United States District Court, D. Colorado
May 6, 2014
UNITED STATES OF AMERICA, Plaintiff,
MARK JORDAN, Defendant.
LEWIS T. BABCOCK, District Judge.
This case is before me on Defendant's Objection to New Government Evidence [Doc # 700]. By Order dated March 21, 2014, I ordered that this motion be held in abeyance pending further briefing by the parties regarding statements Mr. Stone made after he was stabbed. This briefing has been completed, and I now find and conclude as follows:
Before addressing whether Mr. Stone's statements after he was stabbed are admissible as dying declarations, I must determine whether these statements may be considered in the context of Defendant's motion for a new trial even though they were excluded at Defendant's original trial. The parties have not cited any Tenth Circuit authority directly addressing this issue, and there appears to be little authority on point from other jurisdictions.
In support of its argument that Mr. Stone's statements may be considered in the context of Defendant's motion for a new trial, the government principally relies on United States v. Kelly, 539 F.3d 172 (3d Cir. 2008). There, the Third Circuit stated that in determining the credibility of a defendant's "new evidence, " a district court "must weigh the proffered evidence against all of the other evidence in the record, including the evidence already weighed and considered by the jury in the defendant's first trial", id. at 189 (emphasis added), and "should take into account all of the evidence that a jury would be likely to hear and consider were the defendant granted a new trial." Id. at 190. I am persuaded that this broad perspective is the proper approach and that it would be a waste of judicial resources to grant Defendant's motion without considering evidence that will have a significant impact on whether Defendant is likely to be acquitted at a new trial. See United States v. Gwathney, 465 F.3d 1133, 1143 (10th Cir. 2006) (to procure a new trial based on newly discovered evidence, a defendant must show, among other things, that new evidence is of such a nature that in a new trial it would probably produce an acquittal).

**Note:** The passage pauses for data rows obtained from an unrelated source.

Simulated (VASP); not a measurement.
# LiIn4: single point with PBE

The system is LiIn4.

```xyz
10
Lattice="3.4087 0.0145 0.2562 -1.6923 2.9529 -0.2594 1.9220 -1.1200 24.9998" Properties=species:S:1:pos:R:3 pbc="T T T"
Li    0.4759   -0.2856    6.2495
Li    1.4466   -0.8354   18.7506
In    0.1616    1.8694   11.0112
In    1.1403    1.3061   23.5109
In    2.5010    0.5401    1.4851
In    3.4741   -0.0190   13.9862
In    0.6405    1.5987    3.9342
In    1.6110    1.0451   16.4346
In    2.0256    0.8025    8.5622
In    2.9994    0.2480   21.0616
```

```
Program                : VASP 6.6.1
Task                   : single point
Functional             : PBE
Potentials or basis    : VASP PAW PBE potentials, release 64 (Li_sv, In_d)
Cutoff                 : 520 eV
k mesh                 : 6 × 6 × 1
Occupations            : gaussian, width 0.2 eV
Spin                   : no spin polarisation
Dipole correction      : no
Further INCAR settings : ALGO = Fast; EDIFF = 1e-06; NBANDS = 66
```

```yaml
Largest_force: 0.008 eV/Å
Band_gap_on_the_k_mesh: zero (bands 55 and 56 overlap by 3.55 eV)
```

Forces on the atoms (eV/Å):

Having concluded that Mr. Stone's statements after he was stabbed may be considered in the context of Defendant's motion for a new trial, I must next determine whether these statements constitute admissible evidence. The first question in making this determination is whether Mr. Stone's statements qualify as dying declarations under Fed.R.Evid. 804(b)(2). I previously ruled that they did, see United States v. Jordan, 2005 WL 513501 at *1-2 (D. Colo. March 3, 2005), and this is now the law of the case. See McIlravy v. Kerr-McGee Coal Corp., 204 F.3d 1031, 1034 (10th Cir. 2000) (under law of the case doctrine, once a court decides upon a rule of law, that decision should continue to govern the same issue in subsequent stages of the same case). Even if I did not at that time consider Defendant's argument that Mr. Stone's dying declarations should be deemed inadmissible because they reflect mere speculation on Mr. Stone's part, I find this argument unpersuasive. See Shepard v. United States, 290 U.S. 96, 101-2 (1933) (declaration may be inadmissible as dying declaration "if the setting of the occasion satisfies the judge, or in reason ought to satisfy him, that the speaker is giving expression to suspicion or conjecture and not to known facts").
Although I previously concluded that Mr. Stone's statements were dying declarations under Rule 804(b)(2), I ruled that they were nonetheless inadmissible pursuant to Crawford v. Washington, 541 U.S. 36 (2004) because they violated the Sixth Amendment Confrontation Clause. However, the weight of post- Crawford authority has read that decision as recognizing a dying declaration exception to the Confrontation Clause. See Peter Nicolas, "I'm Dying to Tell You What Happened': The Admissibility of Testimonial Dying Declarations Post-Crawford, " 37 Hastings Const. L.Q. 487, 492 & n. 24 (Spring 2010) (collecting cases reading Crawford with "near anonymity" as creating a dying declaration exception to the Confrontation Clause). Indeed, the Supreme Court itself has cited Crawford for acknowledging that dying declarations are an exception to the Confrontation Clause. Giles v. California, 554 U.S. 353, 358 (2008). Under the present state of the law then, I now conclude that Mr. Stone's dying declarations are not subject to the Confrontation Clause, and I therefore need not consider the government's alternative argument that admission of these statements would not violate the Confrontation Clause because they are not testimonial in nature.
IT IS THEREFORE ORDERED that
1. Defendant's Objection to New Government Evidence [Doc # 700] is DENIED with respect to Mr. Stone's Statements after he was stabbed; and
2. The government may present evidence of these statements at a forthcoming evidentiary hearing on Defendant's motion for a new trial.